Asian shares track Wall Street higher, yen weak ahead of Japan vote
SYDNEY (Reuters) -Asian shares tracked Wall Street higher on Friday as still-strong U.S. economic data and robust corporate earnings offset tariff worries, while the yen headed toward a second successive week of loss ahead of Japan's upper house election.
Overnight, the S&P 500 and the Nasdaq again closed at record highs as U.S. data including retail sales and jobless claims beat forecasts, indicating a modest improvement in the economy that should give the Federal Reserve time to gauge the inflation impact from higher U.S. tariffs.
Streaming giant Netflix beat Wall Street's lofty expectations for second-quarter earnings in part due to a weaker U.S. dollar. Its share price, however, fell 1.8% in after-hours trading, with analysts saying much of the growth had already been priced in.
On Friday, MSCI's broadest index of Asia-Pacific shares outside Japan rose 0.8% to its highest since late 2021, bringing the weekly gain to 1.7%.
Japan's Nikkei, however, slipped 0.2%, and the yen was at 148.54 per dollar, down about 0.7% this week after polls showed Prime Minister Shigeru Ishiba's coalition was in danger of losing its majority in the election on Sunday.
Data on Friday showed Japan's core inflation slowed in June due to temporary cuts in utility bills but stayed beyond the central bank's 2% target. The rising cost of living, including the soaring price of rice, is among reasons for Ishiba's declining popularity.
"If PM Ishiba decides to resign on an election loss, USDJPY could easily break above 149.7 as it would usher in an initial period of political turbulence," said Jayati Bharadwaj, head of FX strategy at TD Securities.
"JPY could reverse the recent dramatic weakness if the ruling coalition wins and is able to make swift progress on a trade deal with Trump."
Chinese blue-chips rose 0.3% while Hong Kong's Hang Seng index gained 1.2%.
The Tapei-listed shares of TSMC, the world's main producer of advanced AI chips, rallied 2.2% after posting record quarterly profit on Thursday, though it said future income might be affected by U.S. tariffs.
In the foreign exchange market, U.S. the dollar was on the back foot again on Friday, having bounced 0.3% overnight against major peers on the strong economic data. For the week, it is headed for a second successive gain of 0.6%, bouncing further from a 3-1/2 year low hit over two weeks ago.
Fed Governor Christopher Waller said on Thursday he continues to believe the central bank should cut interest rates at the end of this month, though most officials who have spoken publicly have signalled no desire to move.
Fed funds futures imply next to no chance of a move on July 30, while a September rate cut is just about 62% priced in.

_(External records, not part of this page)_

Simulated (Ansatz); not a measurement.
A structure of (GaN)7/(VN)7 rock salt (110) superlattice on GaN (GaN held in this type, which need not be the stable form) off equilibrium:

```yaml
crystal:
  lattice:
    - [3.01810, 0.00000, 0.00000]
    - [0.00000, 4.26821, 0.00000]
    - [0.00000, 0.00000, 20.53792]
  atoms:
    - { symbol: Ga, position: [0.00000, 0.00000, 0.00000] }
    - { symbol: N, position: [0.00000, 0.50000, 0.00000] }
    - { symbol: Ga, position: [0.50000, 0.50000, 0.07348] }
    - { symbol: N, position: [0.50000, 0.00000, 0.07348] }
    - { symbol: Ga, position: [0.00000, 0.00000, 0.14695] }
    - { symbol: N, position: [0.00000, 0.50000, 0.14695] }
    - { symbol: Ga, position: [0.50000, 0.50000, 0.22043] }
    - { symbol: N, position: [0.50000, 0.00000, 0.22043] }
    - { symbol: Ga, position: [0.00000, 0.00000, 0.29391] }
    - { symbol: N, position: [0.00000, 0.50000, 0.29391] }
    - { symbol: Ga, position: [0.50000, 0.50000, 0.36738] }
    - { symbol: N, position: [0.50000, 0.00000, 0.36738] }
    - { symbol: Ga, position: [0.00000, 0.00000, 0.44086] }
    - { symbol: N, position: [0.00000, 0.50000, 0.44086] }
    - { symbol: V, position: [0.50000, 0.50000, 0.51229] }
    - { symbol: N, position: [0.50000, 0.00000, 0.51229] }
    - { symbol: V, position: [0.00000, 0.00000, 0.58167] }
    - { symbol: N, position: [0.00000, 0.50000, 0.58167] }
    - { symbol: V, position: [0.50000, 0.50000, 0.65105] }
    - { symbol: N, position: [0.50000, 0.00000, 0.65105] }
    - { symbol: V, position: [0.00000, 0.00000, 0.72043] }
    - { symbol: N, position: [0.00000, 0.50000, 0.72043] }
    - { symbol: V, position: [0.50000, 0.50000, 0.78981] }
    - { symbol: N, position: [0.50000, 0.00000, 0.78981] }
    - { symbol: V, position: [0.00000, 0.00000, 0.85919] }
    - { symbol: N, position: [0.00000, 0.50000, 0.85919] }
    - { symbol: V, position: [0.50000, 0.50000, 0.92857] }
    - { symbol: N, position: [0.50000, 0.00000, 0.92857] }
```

Treasury yields were slightly lower in Asia. Benchmark 10-year U.S. Treasury yields slipped 2 basis points to 4.445%, having moved little overnight. Two-year yields also edged 2 bps lower to 3.8981.
Oil prices were mostly steady on Friday, after gaining $1 overnight following a fourth day of drones strikes on Iraqi Kurdistan oil fields, pointing to continued risk in the region.
U.S. crude inched up 0.2% to $67.66 per barrel and Brent also rose 0.2% to $69.68 a barrel. They, however, lost about 1% for the week.
Spot gold prices were steady at $3,337 an ounce but were set for a 0.5% weekly loss.